Over the last five years, the gig economy has taken hold of the U.S. workforce.
Freelancers – individuals who work either part- or full-time on their own schedule doing projects and tasks for others outside the traditional employer-employee relationship – are reported to make up nearly 35% of workers, bringing in a collective $1 trillion in 2016 alone.
For part-time freelancers, their work is often in addition to a full-time employed position, creating a side hustle that brings in a notable second income stream.
Working a freelance gig to earn extra money is helpful in reaching one’s financial goals. But it can be challenging to know exactly where to start and where that additional income should go.
Starting a Side Hustle
Working a second job on top of your first job can be rough, so it helps if you can choose something you are interested in.
In fact, if you have a passion that you can’t make a living at, whether that’s playing an instrument, painting or writing, it might actually make a perfect side hustle.

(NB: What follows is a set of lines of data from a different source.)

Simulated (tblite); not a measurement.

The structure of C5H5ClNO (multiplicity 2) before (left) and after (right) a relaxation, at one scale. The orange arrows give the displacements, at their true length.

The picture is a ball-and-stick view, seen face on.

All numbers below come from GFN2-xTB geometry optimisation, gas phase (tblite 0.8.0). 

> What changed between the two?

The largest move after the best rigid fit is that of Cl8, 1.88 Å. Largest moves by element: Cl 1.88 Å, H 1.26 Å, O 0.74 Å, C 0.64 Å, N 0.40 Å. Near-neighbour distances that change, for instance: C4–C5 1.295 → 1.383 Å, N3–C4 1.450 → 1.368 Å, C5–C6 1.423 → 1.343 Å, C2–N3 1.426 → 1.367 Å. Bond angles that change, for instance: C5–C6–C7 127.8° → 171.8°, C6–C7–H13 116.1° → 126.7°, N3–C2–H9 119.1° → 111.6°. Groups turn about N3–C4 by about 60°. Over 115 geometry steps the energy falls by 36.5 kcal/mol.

If you love animals, you can get paid to pet sit or walk their dog, and if you love gardening, you could pick up some landscaping work.
You don’t need a degree from a culinary institute to put yourself out there as a private chef working from people’s homes. You may be surprised at the ideas you come up with as you brainstorm.
There’s a saying that you have to spend money to make money. This isn’t always true, but in the case of a side hustle, you might need to pay someone to design a website for you or print up flyers or business cards.
If money is tight, you may need to look at ways to cut back on your monthly expenses to cover these costs. There might be some unusual ways to do this you haven’t considered.
For example, if you are struggling to pay the high cost of education debt, consider refinancing with a private lender. You can use the money you save each month and put it toward advertising or other incidental expenses your side hustle costs you.
Check Your Work Contract
Some employers will have clauses built in that do not let you work a side gig or that put a claim on any intellectual property that you create while they employ you, even if you are doing it off the clock.
Be sure that you fully understand your rights and obligations as an employee before proceeding. If you need to get some kind of permission from your employer before going forward, get it in writing.
Manage Your Time
If you aren’t careful, you can burn out working two jobs. Be sure to schedule some downtime for yourself.
Even if burning out isn’t a problem, your family or friends might get tired of never seeing you. If this means that you’re missing happy hour every Friday with the usual gang, you can probably take a rain check, but if you’re skipping your child’s soccer games or date night with your spouse, you may need to step back from the side gig or figure out a way to manage your time better.
The advantage of a side hustle is that unlike a regular second part-time job, you are in charge of when and how much you work, so be sure to use that advantage.
Read also: How I Earned $3,292 in 10 Days [Blog Income Report]
Making The Most of Your Side Hustle Income
Those with additional income from freelancing on the side should consider the following to make the most of their earnings.
Start with a Plan.
Whether you’re working your side hustle each and every day or simply picking up gigs every once in a while, it is imperative to have a plan for that income from the start.
Develop a simple financial plan on your own or with the help of a professional advisor. This allows you to gain a clear picture of what you want to accomplish in your financial life.
Is that an early retirement, being a homeowner, or speeding up the payoff of consumer debts? No matter how big or small the financial objectives, freelancers are far more likely to hit these goals when a sound, realistic plan is in place.
Focus on Debt Reduction.
If your freelancing income is in addition to traditional employment earnings and you have outstanding consumer debt, focus your energy there first.
Whether it is shorter-term debt that was used to cover a financial emergency, or credit card balances that keep accruing interest, developing a plan to reduce what you owe is a smart way to set yourself up for long-term financial success.
Most financial experts suggest starting with either the smallest debt balance or the one with the highest interest rate to kick start a debt repayment plan. Either way, paying off what’s owed to creditors ultimately frees up your extra income for other financial goals.
Read also: How This Mom of 2 Makes a Full-Time Income from Home
Don’t Forget Taxes.
Working a nine to five does not usually create complex tax headaches for employees; having a side hustle that generates additional income might.
Freelancers can do themselves a favor by planning ahead for taxes that may be owed on side hustle income. This process involves setting money aside in an account each time earnings come in. Specifically for the purpose of paying taxes at the end of the year.
The general rule of thumb is that between 20 and 30% should be siphoned off to prepare for a tax bill when additional income is earned throughout the year.
Build Your Wealth
A second income stream from freelancing can make all the difference in achieving your financial goals for both the short- and long-term.
Using your financial plan, determine which “bucket” you want or need to fill in order to reach specific money milestones. And then break down how much of your extra income you have available to put into each category.
Some may focus on establishing an emergency fund. While others may be in a place to save toward a down payment for a home or retirement. No matter the goal, be sure to set aside some of your side hustle income for these specific buckets to begin or continue building wealth for the future.